Book Review - February 2018

Mindset - The New Psychology of Success

Book by Carol S. Dweck, Ph.D.

Review by Jessie Thiel

As managers, directors, trainers and instructional designers, we influence and are often responsible for professional growth and educational opportunities of our fellow employees.  Whether we realize it or not, the approach we take to learning and development can impact the success of educational programming for satisfying business objectives.  In her book, Mindset, Carol Dweck explores learning through two different approaches: what she describes as the fixed mindset and the growth mindset.  Understanding the difference between these two mindsets and operating with sensitivity to both approaches can empower us, the people that we serve, and the businesses we support.

Dweck, a psychology professor at Stanford University, begins by explaining what constitutes the two different mindsets and describes specific scenarios that inspired her research.  She noticed there is a distinct difference in the approach people have to mastering difficult material or tasks and the learning processes that they employ based on their approach.  She explains that some people believe in and rely on innate qualities and natural ability as a predetermined path to success or failure (the fixed mindset), while others believe that effort and perseverance play a significant role in both success and failure (the growth mindset).  While her research consists of countless case studies about attitudes and decisions that indicate one mindset or the other and the consequences that follow, her book also includes neurological findings to support the physiological brain growth that occurs when people apply themselves and true learning takes place. 
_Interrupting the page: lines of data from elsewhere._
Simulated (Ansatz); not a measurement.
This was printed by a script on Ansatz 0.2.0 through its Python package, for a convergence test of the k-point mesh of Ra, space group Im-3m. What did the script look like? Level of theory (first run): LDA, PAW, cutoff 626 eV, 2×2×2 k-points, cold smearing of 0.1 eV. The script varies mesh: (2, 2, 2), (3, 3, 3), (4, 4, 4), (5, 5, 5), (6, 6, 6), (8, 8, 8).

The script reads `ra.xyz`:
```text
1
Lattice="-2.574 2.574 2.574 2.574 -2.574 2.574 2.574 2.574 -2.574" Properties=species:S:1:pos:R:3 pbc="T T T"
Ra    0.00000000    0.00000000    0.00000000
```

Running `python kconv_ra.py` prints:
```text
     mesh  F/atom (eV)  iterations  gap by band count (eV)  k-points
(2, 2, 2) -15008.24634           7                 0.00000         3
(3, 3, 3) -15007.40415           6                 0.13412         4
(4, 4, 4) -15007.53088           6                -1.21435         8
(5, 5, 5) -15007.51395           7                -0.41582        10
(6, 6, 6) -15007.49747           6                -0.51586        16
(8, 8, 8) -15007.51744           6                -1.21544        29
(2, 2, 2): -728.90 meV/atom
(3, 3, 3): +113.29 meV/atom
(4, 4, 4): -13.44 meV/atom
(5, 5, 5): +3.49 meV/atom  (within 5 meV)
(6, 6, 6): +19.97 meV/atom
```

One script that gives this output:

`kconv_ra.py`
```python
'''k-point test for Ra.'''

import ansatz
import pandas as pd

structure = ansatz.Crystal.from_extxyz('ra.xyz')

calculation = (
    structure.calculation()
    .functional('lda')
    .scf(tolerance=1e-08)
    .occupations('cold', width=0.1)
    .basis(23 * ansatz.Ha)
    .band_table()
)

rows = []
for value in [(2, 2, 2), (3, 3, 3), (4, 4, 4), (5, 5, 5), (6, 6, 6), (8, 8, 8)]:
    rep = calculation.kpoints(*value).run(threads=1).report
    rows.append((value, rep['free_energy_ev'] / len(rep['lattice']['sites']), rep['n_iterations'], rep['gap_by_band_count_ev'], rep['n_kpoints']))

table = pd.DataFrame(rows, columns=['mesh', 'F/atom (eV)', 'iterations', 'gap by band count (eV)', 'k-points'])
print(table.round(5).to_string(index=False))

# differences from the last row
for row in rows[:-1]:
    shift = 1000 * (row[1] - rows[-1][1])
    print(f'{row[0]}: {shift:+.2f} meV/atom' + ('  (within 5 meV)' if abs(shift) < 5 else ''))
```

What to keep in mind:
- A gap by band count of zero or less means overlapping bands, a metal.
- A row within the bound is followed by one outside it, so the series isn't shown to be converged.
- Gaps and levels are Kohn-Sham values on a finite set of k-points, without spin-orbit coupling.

Dweck does not limit applications of the two mindsets to intellectual growth, but includes the implications for physical training of athletes, attitudes of business leaders in successful industries, and even social and emotional opportunities in interpersonal relationships.  Although the pages are filled with Dweck’s extensive research, her conversational tone relays case studies of well known athletes, coaches and CEO’s along with various student populations, making it a quick read.  She challenges her readers to view their own lives through a growth mindset approach and even includes detailed steps on how to implement this perspective successfully.

I recommend this book to anyone looking for inspiration to grow in their own professional role or aiming to better understand and meet the needs of their constituents.  The book’s organization combined with the author’s writing style provide a collection of case studies, concrete examples and practical steps that can be used as a reference manual for educators, coaches, and business leaders alike.